Hedge fund titans warn of financial crisis-like market signals

Hedge fund manager J. Kyle Bass, the founder of Hayman Capital Management, made an ominous observation about the markets.

Speaking at the SALT Conference in Las Vegas on Wednesday, Bass said: “If I was to draw an analogy to where we are today, comparatively speaking, to where we’ve been in the past, I think we’re in March or April 2007 in the context of the credit and equity markets.”

This was the period that preceded the financial crisis, which led to the worst US recession since the Great Depression.

Bass, who shot to fame for his bet against the subprime housing market, noted that his fund closed all risk positions between July and December of last year in the credit and equity markets.

Kyle Bass, founder and principal of Hayman Capital Management. (Photo by Rob Kim/Getty Images)
Kyle Bass, founder and principal of Hayman Capital Management. (Photo by Rob Kim/Getty Images)

“It took us a long time, much longer to close some positions than I assumed we could close relatively easily,” Bass said, adding that “you better get things right.”

A number of hedge fund managers have been raising concerns about liquidity, or the lack of it. The idea is that if the market sells off, there won't be enough participants to take the other side of the trade, exacerbating the falling prices.

Fellow panelist Leon Cooperman, the founder of Omega Advisors, said earlier during the discussion that he thinks the market is not well.

“My observation is the market is reasonably fully valued, but the market is broken. The market structure that my father dealt with is different from the market structure I’m dealing with,” Cooperman said. He placed blame for the lack of liquidity on the Volcker Rule, Dodd-Frank, the elimination of the Uptick Rule, and the demise of the specialist system in the financial markets.

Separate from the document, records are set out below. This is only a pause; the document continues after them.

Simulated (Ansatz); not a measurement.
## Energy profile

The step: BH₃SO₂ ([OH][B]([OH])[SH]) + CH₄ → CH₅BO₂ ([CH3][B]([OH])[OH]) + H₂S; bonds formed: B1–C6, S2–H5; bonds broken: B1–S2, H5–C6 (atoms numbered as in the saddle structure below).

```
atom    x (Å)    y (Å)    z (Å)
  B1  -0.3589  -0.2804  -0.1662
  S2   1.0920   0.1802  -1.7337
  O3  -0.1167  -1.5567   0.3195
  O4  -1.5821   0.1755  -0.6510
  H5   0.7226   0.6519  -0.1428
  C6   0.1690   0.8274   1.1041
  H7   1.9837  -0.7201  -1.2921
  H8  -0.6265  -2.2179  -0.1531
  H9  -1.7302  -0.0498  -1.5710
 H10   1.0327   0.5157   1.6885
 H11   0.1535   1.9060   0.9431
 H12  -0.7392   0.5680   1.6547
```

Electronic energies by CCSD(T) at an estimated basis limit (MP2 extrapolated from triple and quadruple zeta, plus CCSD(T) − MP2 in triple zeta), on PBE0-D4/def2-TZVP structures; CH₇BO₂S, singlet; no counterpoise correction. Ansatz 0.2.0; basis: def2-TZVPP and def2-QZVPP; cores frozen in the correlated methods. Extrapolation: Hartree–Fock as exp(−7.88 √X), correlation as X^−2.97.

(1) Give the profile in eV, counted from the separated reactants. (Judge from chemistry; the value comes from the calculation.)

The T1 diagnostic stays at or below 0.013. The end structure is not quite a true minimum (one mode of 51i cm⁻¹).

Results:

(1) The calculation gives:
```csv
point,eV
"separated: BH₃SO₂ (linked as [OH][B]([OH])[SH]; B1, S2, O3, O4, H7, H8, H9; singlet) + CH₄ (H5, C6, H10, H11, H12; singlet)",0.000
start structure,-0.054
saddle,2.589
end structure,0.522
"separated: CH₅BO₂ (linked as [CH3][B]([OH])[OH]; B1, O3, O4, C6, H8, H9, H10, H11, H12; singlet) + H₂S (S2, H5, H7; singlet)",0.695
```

“I tell my people they should charge a million dollars for a marriage license and get divorced for free,” Cooperman said. “So before we do anything and buy anything we’ve got to really know what we’re doing because it can be very hard to get out. It’s a different environment.”

Leon Cooperman (Photographer: Andrew Harrer/Bloomberg)
Leon Cooperman (Photographer: Andrew Harrer/Bloomberg)

In other words, it's becoming harder to exit positions.

Macro fund manager Paul Brewer, the CIO of Rubicon Fund Management, said on the panel that liquidity for them has been fine, but they have seen some “peculiar air pockets” where it’s tricky to get out of positions.

“Actually, the price-makers are retreating. They don’t take risk anymore. And so, a lot of the trading is by appointment.”

Brewer later added that he thinks we’re approaching an important juncture as central bank policy is running out of traction. He thinks there will be a repricing at some point.

The question, of course, is when that will happen.

“I would say we’re sort of at equilibrium,” Ken Tropin, the founder of Graham Capital Management, said. “It doesn’t feel to me like the market is about to fall out of bed. I don’t see the psychology of the investor beings spooked. On the other hand, I don’t see anybody particularly confident.”